How to get the time an element that has CSS transition with easeOutSine needs to cover a certain distance?

Question

Ok, this is one for math people, I guess. I have some basic knowledge of ease functions but need some helping hand with this.

I have an element that is translated with CSS transition (translateX) using ‘easeOutSine’ function.

It covers distance A in 1500 ms. I need to find out how much time it needs to cover a distance B (somewhere in between)

The function for ‘easeOutSine’ is:

function easeOutSine(t, b, c, d) {
    return c * Math.sin(t/d * (Math.PI/2)) + b;
}

Obviously A and B are known values for me. But I need to know where to put them in the arguments or how to handle this at all. Thanks very much in advance!

EDIT:

Example: Let’s say the element moves 1000px in those 1500ms. How much time has exactly passed when it is at 360px? It is simple to find out when it moves linear but I can’t get ahead of this with the easeOutSine function. (When it reaches this position I’d like to attach a class to another element)

Answer 1

Assumptions

What I'm hearing is that if you were to trace the line y = c * sin(t/d*pi/2) + b on a piece of paper from t=0 to t=1500, the distance traveled by your pencil would be A. Your goal is to find the t such that the distance is B.

Solution

Long story short, you're gonna be looking at the arc length formula. Specifically, you're going to need to solve B = integral from 0 to t of sqrt(1+(pi*c/(2d))^2 * cos(pi*t/(2*d))^2)dt, where B, c, and d are constants and the variable you're looking for is B.
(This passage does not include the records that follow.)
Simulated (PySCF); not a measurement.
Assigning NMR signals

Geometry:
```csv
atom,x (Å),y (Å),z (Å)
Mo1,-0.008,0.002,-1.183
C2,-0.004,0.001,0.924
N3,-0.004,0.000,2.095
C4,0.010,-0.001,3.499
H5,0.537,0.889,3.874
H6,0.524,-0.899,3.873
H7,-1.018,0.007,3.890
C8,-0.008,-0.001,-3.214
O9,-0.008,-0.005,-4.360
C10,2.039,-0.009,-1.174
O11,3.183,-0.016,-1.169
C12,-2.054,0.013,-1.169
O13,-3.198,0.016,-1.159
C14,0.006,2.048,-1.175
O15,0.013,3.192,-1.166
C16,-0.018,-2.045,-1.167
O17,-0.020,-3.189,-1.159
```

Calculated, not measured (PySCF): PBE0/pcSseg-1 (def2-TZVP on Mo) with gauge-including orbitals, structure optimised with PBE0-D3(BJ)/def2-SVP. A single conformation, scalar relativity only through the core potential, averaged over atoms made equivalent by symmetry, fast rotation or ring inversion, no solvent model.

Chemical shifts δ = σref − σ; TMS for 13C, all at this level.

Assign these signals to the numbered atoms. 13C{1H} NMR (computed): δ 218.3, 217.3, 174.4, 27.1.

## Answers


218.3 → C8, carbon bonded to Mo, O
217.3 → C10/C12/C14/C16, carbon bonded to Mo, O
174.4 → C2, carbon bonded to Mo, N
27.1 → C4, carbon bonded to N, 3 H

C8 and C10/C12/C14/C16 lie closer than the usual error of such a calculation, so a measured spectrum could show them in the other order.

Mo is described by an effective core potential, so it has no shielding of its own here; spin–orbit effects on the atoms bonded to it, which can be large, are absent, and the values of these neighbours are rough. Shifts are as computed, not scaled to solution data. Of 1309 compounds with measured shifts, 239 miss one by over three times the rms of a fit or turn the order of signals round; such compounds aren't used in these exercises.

It's not really obvious to me how the information you have about A can help you solve this, so I would recommend a binary search for t where your initial range is from [0, 1500] and you 'evaluate' the function (that integral) via some technique for approximating integrals. The function y = integral from 0 to t of sqrt(1+(pi*c/(2d))^2 * cos(pi*t/(2*d))^2)dt is monotonic over t, so that would get you the correct answer.

Sorry about how mathy that got; what you're looking to do isn't really possible to calculate explicitly. You might want to check out some tutorial on how to binary search an answer to a math problem if you're not familiar with that method. Good luck!